We the People: In praise of the smoke-filled room?

It is time to examine the way we used to do things in our political system and reevaluate some of the practices in order to repair our ineffectual government.

Our political system, to a large extent, is broken because of the emotional and divided political climate in the United States. This climate makes it impossible even to address the difficult problems the dysfunction has engendered.

We must bridge the gap between the political “sides” and between abstract political theory and practical political activity. Unfortunately, anger and frustration cloud the political climate and voters get angry with politicians as well as with idea of political compromise.

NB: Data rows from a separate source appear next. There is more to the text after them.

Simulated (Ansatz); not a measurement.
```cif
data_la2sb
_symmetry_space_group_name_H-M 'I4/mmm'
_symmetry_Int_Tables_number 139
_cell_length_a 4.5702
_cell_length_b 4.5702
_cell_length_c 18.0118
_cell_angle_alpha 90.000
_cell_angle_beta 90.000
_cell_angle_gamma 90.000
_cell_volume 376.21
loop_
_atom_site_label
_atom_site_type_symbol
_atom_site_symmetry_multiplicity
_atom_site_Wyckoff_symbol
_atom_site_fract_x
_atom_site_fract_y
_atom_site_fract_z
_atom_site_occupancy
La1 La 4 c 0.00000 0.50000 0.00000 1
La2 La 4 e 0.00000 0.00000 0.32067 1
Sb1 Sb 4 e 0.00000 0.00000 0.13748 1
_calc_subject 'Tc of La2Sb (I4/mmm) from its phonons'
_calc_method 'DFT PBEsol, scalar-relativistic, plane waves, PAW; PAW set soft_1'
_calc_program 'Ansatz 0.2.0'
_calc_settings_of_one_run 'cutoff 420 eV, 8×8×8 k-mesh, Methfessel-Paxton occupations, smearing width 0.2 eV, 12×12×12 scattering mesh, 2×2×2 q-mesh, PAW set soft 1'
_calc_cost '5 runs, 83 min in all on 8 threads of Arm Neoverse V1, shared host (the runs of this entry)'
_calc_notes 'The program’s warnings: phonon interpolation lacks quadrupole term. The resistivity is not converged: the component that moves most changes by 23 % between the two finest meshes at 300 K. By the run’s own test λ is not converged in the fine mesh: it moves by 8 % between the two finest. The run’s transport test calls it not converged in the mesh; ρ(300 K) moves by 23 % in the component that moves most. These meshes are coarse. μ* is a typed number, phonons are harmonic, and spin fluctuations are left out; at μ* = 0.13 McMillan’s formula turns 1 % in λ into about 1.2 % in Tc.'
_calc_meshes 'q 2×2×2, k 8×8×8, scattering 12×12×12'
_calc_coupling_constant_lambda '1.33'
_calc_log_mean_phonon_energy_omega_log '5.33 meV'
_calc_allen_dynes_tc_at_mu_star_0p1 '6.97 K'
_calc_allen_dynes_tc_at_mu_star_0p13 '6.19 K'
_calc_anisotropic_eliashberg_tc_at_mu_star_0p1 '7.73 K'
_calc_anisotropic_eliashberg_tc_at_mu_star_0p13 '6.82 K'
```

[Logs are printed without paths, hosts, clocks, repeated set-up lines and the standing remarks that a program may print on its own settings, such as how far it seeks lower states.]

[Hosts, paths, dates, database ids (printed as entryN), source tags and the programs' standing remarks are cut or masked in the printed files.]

Mr. Trump won the presidential race because he was not a politician. In fact, he is not even a Republican! Mr. Trump registered as a Republican in 1987 but before that he was an independent, then, a Democrat, and, then, a Republican. He has said, “I do not wish to enroll in a party.”

The desire to forsake the party system reflects an anti-establishment sentiment that lifted him to victory. It gives America a president with no political alliances and no party loyalty.
He claims this assures his independence but it only assures an independence from concern for the consequences of his actions. He is only responsible to Twitter or Facebook. He has no compunction. which is great when you are a conduit for the nation’s negative, anti-establishment sentiments.

However, he is the president of the United States of America! Mr. Trump is a mere weathervane which whips to and fro propelled by the different demands of the discontented and disheartened in America. He should be serving all Americans.’

Paul Ryan, when he took over as speaker of the House, lamented that the American people “look at Washington and all they see is chaos. What a relief to them it would be if we finally got our act together.”

Mr. Trump was elected because chaos is now ensconced in our political system. It is fostered by a preference for political rhetoric over political action.

Our political system is stalled because voters are driven to expect instant gratification and instantaneous communication. As long as the president sounds good, he does not have to be good. It is time to look backward.

In the old days, local leaders of political parties would act as intermediaries between the “system” and the public information, organization or assistance needed. Americans  demonize political professionals and political parties but that system was able to get things done for them.

There were abuses and problems with the party system but that could be controlled with some reform. Without political parties and congressional committees, it is unlikely that politicians would be capable of getting organized to accomplish anything at all.           

The political party system can be undemocratic and secretive, but it created a mechanism for coordination, cooperation and accountability. The accountability of political leaders to the party officials as well as to the public discouraged antisocial and self destructive political behavior.

The inability to debate and to compromise is the most significant factor in our current dysfunction. Former Senate Majority Leader Tom Daschle wrote in 2014, “The lack of opportunities for honest dialogue and creative give-and-take lies at the root of today’s dysfunction.” Chaos has taken control of the process and that makes it impossible to govern.  

The frustration has pushed our political preferences toward populists and strong individuals. We now deal with ideological polarization, the ascendancy of social media and the radicalization of Republican and Democratic voters who now eschew their own parties.

When radicals on both sides of the political spectrum are given a free hand, we inherit government dysfunction, which increases public anger, giving additional political fodder to the zealots and demagogues who merely stymie political cooperation.   

Can the problem be addressed? There is no easy fix for the current communication and cooperation dysfunction in our political system. Limits on political spending still are needed. Citizens United must be reevaluated.

We need regular Americans to become involved in the political party process. This would alleviate some of the visceral hostility to politicians and political parties.

We need citizens to examine the political process and not to embrace negativism. The most pressing political problem today is to get citizens to work on improving the establishment instead of forsaking it.